Proof. Let $T'$ be the binary tree obtained from $T$ when $X$ is added as the right child of $Y$. Compare the inorder traversal on $T$ and that on $T'$. By the definition of inorder traversal, the difference between them can happen only when each traverses the subtree rooted at $Y$.

Both traversals will visit the same left subtree of $Y$ first. Then both will visit $Y$. When it is time to visit the right subtree of $Y$, the former traversal has nothing to do since $Y$ has no right child in $T$ while the latter traversal will visit one more node, $X$ since $Y$ has $X$ as its right child in $T'$.

Since the nodes in $T$ is visited in its natural order by the former traversal, the nodes in $T'$ is visited in its natural order by the latter traversal as $X$ is the very next node that is larger than $Y$. By definition, $T'$ is a BST. According to the above uniqueness lemma, $X$ must be inserted as the right child of $Y$. Q.E.D.

Answer 2

Maybe this is not the "proof" you're looking for, but here's an attempt to convince anyone that $X$ will be inserted in the binary-search tree (BST) as $Y$'s right child.

The "proof" relies on the binary-search tree property and on the definition and correctness of the "insertion" and "successor" functions of a BST.

You start with the definition of a successor of a node $y$ in a BST:

1. If a node $y$ has a right subtree, then the successor of $y$, call it $z$, is the minimum node of that right subtree

2. Otherwise, it is the first ancestor of $y$, lets call it $z$, such that $y$ falls in the left subtree of $z$.

3. If $z$ is not found in the previous two points, then $z$ does not exist, which implies that $y$ is the greatest element in the BST.

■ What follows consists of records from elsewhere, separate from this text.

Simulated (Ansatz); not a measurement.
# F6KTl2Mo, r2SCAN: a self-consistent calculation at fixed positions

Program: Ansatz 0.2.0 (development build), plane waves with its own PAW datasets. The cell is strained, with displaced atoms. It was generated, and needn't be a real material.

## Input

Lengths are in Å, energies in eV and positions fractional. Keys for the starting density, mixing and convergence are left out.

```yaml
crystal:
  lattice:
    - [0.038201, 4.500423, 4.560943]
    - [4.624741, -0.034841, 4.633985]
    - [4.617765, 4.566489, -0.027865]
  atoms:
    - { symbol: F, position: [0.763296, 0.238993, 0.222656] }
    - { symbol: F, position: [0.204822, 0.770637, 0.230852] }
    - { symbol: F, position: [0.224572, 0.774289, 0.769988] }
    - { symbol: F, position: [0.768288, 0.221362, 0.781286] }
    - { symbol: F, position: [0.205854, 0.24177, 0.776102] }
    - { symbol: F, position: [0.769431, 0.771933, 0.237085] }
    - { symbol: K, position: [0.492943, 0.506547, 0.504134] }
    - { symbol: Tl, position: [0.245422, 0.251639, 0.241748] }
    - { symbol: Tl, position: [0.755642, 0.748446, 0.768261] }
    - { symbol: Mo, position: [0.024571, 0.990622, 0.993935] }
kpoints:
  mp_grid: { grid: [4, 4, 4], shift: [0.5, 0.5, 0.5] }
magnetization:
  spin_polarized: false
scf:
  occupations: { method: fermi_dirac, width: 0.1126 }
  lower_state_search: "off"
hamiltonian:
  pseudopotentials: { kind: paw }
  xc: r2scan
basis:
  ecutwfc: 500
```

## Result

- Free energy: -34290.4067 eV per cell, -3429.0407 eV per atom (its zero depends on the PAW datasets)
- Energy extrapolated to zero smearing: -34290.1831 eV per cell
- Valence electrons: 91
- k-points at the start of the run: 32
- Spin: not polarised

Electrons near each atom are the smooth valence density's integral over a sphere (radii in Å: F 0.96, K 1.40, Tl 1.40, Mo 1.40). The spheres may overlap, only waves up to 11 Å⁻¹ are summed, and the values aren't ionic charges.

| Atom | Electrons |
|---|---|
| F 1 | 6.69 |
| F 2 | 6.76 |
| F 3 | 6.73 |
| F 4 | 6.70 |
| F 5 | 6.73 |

However, we also need to look at the pseudocode of the insertion function.

function insertion(T, x):
    // T is the binary-search tree
    // x is the element which needs to inserted in T
    if is_empty(T):
        T.root = x
    else:
        c = T.root  // c is the current node.
        p = c.parent  // p is the parent of c
    while is_not_null(c):
        p = c
        if x < c:
            c = c.left
        else:
            c = c.right
    if x < p:
        p.left = x
    else:
        p.right = x
    x.parent = p

Since, in your case, we know that $T$ is not empty, then the else block will be always executed in any run of the insertion algorithm. In the while loop, we go down the tree, until we find a node that is null (and c represents this null node). However, note that we keep track of the parent of that null node c, i.e. p. We know that p is going to be the parent of x, but we still do not know if x needs to be the left or right child of p, given that x could either be respectively smaller or greater than p. Once that is determined, using the if-else block after the while loop, we can also set the parent of x to be p.

I will not prove that this insertion algorithm is correct, that is, it maintains the BST property. We assume it is correct. Here's the "proof" then.

We know that $Y$ does not have a right child, but it has a successor. Therefore, the successor must be the first ancestor of $Y$, call it $Z$, such that $Y$ falls in the left subtree of $Z$. We know that $Z$ exists (by assumption). If you insert $X$ in the binary-search tree $T$, such that $Y < X < Z$, then $X$ will be the next successor of $Y$ (by definition).

Given that $Y < X < Z$, at some point during the insertion algorithm, the condition x < c is false (because $X > Y$), where c is $Y$ and x is $X$. This must be true because there is no node between $Y$ and $X$ in the tree. Hence, in that case, $X$ will consequently be inserted in the tree as $Y$'s right child.